MANILA – “It’s complicated.”
This was how Malacañang described the current status of its relationship with the communist movement after two of President Rodrigo Duterte’s leftist appointees to the Cabinet were rejected by the powerful Commission on Appointments.
"...[Y]ou know, if we are going to work together, then there must be some form of agreement. And apparently, at this stage, it’s a little bit… ‘complicated.’”
Leftist lawmakers have said they would hold an emergency meeting to reassess their membership with the supermajority at the House of Representatives after the CA, dominated by the President’s allies, rejected Wednesday the appointment of peasant leader Rafael Mariano as Agrarian Reform Secretary.

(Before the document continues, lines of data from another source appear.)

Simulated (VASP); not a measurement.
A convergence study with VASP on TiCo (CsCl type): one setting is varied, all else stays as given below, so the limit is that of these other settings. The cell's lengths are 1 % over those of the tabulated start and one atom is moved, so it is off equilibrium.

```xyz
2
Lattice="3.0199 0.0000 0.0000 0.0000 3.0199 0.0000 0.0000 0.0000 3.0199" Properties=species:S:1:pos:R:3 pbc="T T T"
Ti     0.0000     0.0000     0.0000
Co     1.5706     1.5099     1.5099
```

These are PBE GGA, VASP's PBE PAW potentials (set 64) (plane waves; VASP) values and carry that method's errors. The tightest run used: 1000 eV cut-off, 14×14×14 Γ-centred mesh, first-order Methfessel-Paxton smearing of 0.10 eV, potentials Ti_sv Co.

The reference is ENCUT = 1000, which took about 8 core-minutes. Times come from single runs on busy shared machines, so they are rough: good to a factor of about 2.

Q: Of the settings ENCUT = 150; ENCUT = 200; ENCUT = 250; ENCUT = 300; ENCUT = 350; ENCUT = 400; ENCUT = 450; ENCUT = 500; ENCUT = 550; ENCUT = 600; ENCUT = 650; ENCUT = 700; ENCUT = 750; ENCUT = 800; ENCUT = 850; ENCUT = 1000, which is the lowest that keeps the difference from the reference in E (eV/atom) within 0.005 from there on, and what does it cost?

This followed the bicameral body's rejection of activist Judy Taguiwalo as Social Welfare Secretary last month.
Presidential Spokesperson Ernesto Abella said leftist lawmakers, collectively called the Makabayan bloc, were free to “express their own belief, disbelief or participation, non-participation, support and non-support” for the government.
“It’s going to be their call if they resign or not resign. But it’s quite regrettable that… people of opposing beliefs are not there,” Abella said in a news conference in Malacañang.
Duterte, a self-proclaimed socialist, had tapped left-leaning leaders to hold key positions in government at the start of his term as he pursued peace negotiations with the Left.
But he has been accused of not doing enough to spare his leftist Cabinet appointees from rejection.
The promising resumption of peace talks between government and the National Democratic Front of the Philippines early in Duterte's term turned sour when Duterte ordered its suspension over the string of rebel attacks on state forces.
In putting negotiations on hold, the government panel also cited the Left's call for its armed wing to beef up forces in response to Duterte's martial law declaration over Mindanao amid clashes between government troops and terrorists in Marawi City.
Despite the suspension, Abella said Duterte “continues to be open” to the Left.
“However, there must be an agreement on both sides. You know, when you say Left, that’s a very broad label covering just about everybody, from the Cabinet secretaries, all the way to those who are in the field,” he said.